Authorities across Mexico must pass and implement laws making enforced disappearance a criminal offence in accordance with international human rights law, Amnesty International said as one state considers a bill to outlaw the practice.
Nuevo León, near the US border, is one of several Mexican states that have seen a surge in violence in recent years, including abductions and enforced disappearances in which members of criminal gangs and also the armed forces and police are implicated.
On 19 January, state authorities will discuss a proposed bill to criminalize enforced disappearance. If the bill is passed, Nuevo León will join eight of Mexico’s states with such legislation.
“Many of the enforced disappearances taking place across Mexico involve municipal or state police, which may fall outside the federal jurisdiction and the scope of the present federal law,” said Javier Zúñiga, Special Advisor to Amnesty International.
“Successfully passing this key law in Nuevo León will strengthen efforts across the country to introduce legislation and ensure the effective investigation and prosecution of current and future enforced disappearance cases.”
Cases of illegal detention and abduction in which public officials are implicated are often not investigated in Mexico, with authorities preferring to place blame solely with criminal organizations.
“Under international law, the state must prevent enforced disappearances and bring those responsible to justice,” said Javier Zúñiga.
“The authorities must not wait for the new legislation to be passed to take immediate action on many cases where there is overwhelming evidence of involvement of the army, navy or the police.”
Almost 50,000 people have been killed and thousands have gone missing across Mexico since December 2006, when President Calderón took office and deployed the armed forces to combat organized crime networks.
Conflict between drug cartels has spread to many states and cities, such as Monterrey, the state capital of Nuevo León.
There are widespread reports of collusion of public officials. The militarized response to criminal gangs has also resulted in gross human rights violations such as torture, enforced disappearance and unlawful killings. Impunity for these crimes remains the norm.
Local human rights organizations have documented hundreds of cases where people have been abducted or disappeared in the state. They claim that municipal and state police – frequently accused of collusion with criminal gangs – have been directly or indirectly implicated in 40 per cent of these cases.
Under Mexico’s federal government system, each of the 31 states, plus the Mexico City federal district, have their own criminal jurisdiction.

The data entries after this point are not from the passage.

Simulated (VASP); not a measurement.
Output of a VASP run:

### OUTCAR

This means that responsibility often falls to state rather than federal authorities to investigate and prosecute crimes such as enforced disappearance, illegal detention and abduction.
Victims and NGOs have found many obstacles to getting such cases investigated effectively or clarifying the role played by state agents.
Mexico has ratified the International Convention for the Protection of All Persons from Enforced Disappearance.
However, it has failed to recognize the Enforced Disappearances Committee’s remit to receive and consider communications lodged by victims or by other states parties to the Convention.
“By not having adequate laws in place to ensure that disappearances are investigated and prosecuted effectively as a criminal offence, Mexico is not complying with its international obligations,” said Javier Zúñiga.
“We urge legislators in Nuevo León and other Mexican states to change this.”